Matter of Jackson v Anderson |
2017 NY Slip Op 02985 |
Decided on April 19, 2017 |
Appellate Division, Second Department |
Published by New York State Law Reporting Bureau pursuant to Judiciary Law § 431. |
This opinion is uncorrected and subject to revision before publication in the Official Reports. |
Decided on April 19, 2017 SUPREME COURT OF THE STATE OF NEW YORK Appellate Division, Second Judicial Department
JOHN M. LEVENTHAL, J.P.
JEFFREY A. COHEN
SYLVIA O. HINDS-RADIX
FRANCESCA E. CONNOLLY, JJ.
2016-06438
v
Adrian H. Anderson, etc., et al., respondents.
Miller & Miller, Brooklyn, NY (Andrew R. Miller of counsel), for petitioner.
Eric T. Schneiderman, Attorney General, New York, NY (Michael A. Berg of counsel), for respondent Peter M. Forman.
DECISION & JUDGMENT
Proceeding pursuant to CPLR article 78 to review a determination of the respondent Peter M. Forman, a Judge of the County Court, Dutchess County, dated December 8, 2015, denying the petitioner's application for an amendment to his pistol license.
ADJUDGED that the determination is confirmed, the petition is denied, and the proceeding is dismissed on the merits, without costs or disbursements.
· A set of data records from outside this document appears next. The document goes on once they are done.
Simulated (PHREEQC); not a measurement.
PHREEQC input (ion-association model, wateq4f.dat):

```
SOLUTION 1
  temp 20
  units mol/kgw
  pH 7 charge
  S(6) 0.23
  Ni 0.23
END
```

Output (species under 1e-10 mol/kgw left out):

Penal Law § 400.00(1), which sets forth the eligibility requirements for obtaining a pistol license, requires, inter alia, that the applicant be at least 21 years of age, of good moral character with no prior convictions of a felony or serious offense, and a person "concerning whom no good cause exists for the denial of the license" (Penal Law § 400.00[1][h]). A person may also apply to amend his or her pistol license to include additional weapons (see Penal Law § 400.00[9]). "A pistol licensing officer has broad discretion in ruling on permit applications and may deny an application for any good cause" (Matter of Orgel v DiFiore, 303 AD2d 758, 758; see Penal Law § 400.00[1][g]; Matter of Gonzalez v Lawrence, 36 AD3d 807, 808).
Contrary to the petitioner's contention, the determination of the respondent Peter F. Forman (hereinafter the respondent) that good cause existed, based on the petitioner's criminal history, to deny the petitioner's application to amend his license to include additional handguns was not arbitrary and capricious, and should not be disturbed (see Matter of Velez v DiBella, 77 AD3d 670, 670-671; Matter of Gonzalez v Lawrence, 36 AD3d at 808). The fact that the majority of the petitioner's arrests resulted in the dismissal of the charges against him, or were ultimately resolved in his favor, did not preclude the respondent from considering the underlying circumstances surrounding those arrests in denying the application (see Matter of Velez v DiBella, 77 AD3d at 670-671; Matter of Gonzalez v Lawrence, 36 AD3d at 808).
Moreover, the petitioner's constitutional challenge to the licensing scheme is unfounded (see Matter of Gonzalez v Lawrence, 36 AD3d 807). We further note that the petitioner's contention that certain aspects of the licensing eligibility requirements of Penal Law § 400.00(1) unconstitutionally infringe upon his right to bear arms under the Second Amendment (US Const, 2d Amend) is not properly before this Court in an original proceeding pursuant to CPLR article 78, as a declaratory judgment action is the proper vehicle for challenging the constitutionality of a statute (see Matter of Velez v DiBella, 77 AD3d at 671).
LEVENTHAL, J.P., COHEN, HINDS-RADIX and CONNOLLY, JJ., concur.